What the hell?
You know...'rabbit, rabbit?' The thing you say on the first of each month to bring fortune to your family and home? No? Well, now you know! Speaking of rabbits, under the Chinese zodiac, those born in the year of the rabbit are gentle, sensitive, compassionate, amiable, modest and merciful, with a strong memory.
I should be a rabbit. Sadly, I'm not. I'm a pig. Keep your snarky comments to yourself, please.
While we're on the topic of good fortune, I had the particularly good fortune to be selected as a reader of Kay Bratt's , 'Chasing China'. On top of that, I scored an interview. For those unfamiliar with Kay, she spent four years living in China. While there she volunteered in an orphanage. 'Chasing China' is a work of fiction, based on her experiences, thoughts, and passions.

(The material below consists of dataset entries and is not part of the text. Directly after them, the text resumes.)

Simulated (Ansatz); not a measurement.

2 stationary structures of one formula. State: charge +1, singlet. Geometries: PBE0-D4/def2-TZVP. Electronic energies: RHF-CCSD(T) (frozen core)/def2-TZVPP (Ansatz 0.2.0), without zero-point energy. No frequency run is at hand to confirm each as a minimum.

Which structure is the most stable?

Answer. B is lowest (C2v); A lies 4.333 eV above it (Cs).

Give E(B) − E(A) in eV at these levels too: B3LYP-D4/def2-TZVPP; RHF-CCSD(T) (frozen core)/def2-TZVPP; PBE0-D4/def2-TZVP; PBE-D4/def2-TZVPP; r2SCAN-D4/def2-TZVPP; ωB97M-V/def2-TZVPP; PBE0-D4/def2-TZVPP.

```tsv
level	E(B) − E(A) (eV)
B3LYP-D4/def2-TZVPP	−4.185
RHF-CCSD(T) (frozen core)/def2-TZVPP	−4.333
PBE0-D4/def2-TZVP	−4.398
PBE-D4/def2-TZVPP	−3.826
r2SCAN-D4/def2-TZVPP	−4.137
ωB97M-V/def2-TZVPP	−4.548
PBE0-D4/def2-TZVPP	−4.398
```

Let's start with the interview, shall we?
Do you ever see yourself returning to China to work in another (or the same) orphanage? How did you manage to come home and not adopt? I imagine that had to be tough…
Oh, believe me; I brought some of the kid’s home! But unfortunately I had to take them back, too. While working at the orphanage, it was a constant fight against the yearning to adopt. I met many children there that I carried a deep, motherly love for and could see adding to my family. (Several of those children are featured in Chasing China!) However, to adopt would have made it impossible for me to continue to do the amount of work I was doing, because I would have had to slow down to concentrate on bonding with an adopted child. In some cases that can take more time and attention than parents can imagine, so I chose to continue helping many kids rather than only one. Also, a specific little girl came into my life and her status made it impossible to adopt her. I knew that if I were to ever adopt, it would have to be her or no one. It wasn’t meant to be but we are still working on getting her status changed so that she can have a family again one day. As for the future, when my youngest daughter sets off to college in a couple of years, I see myself conquering the empty nest syndrome by involving myself in another orphanage. It probably won’t be the orphanage I wrote about in my book, but anywhere that I will be satisfied with anywhere that I can make a difference in the lives of children.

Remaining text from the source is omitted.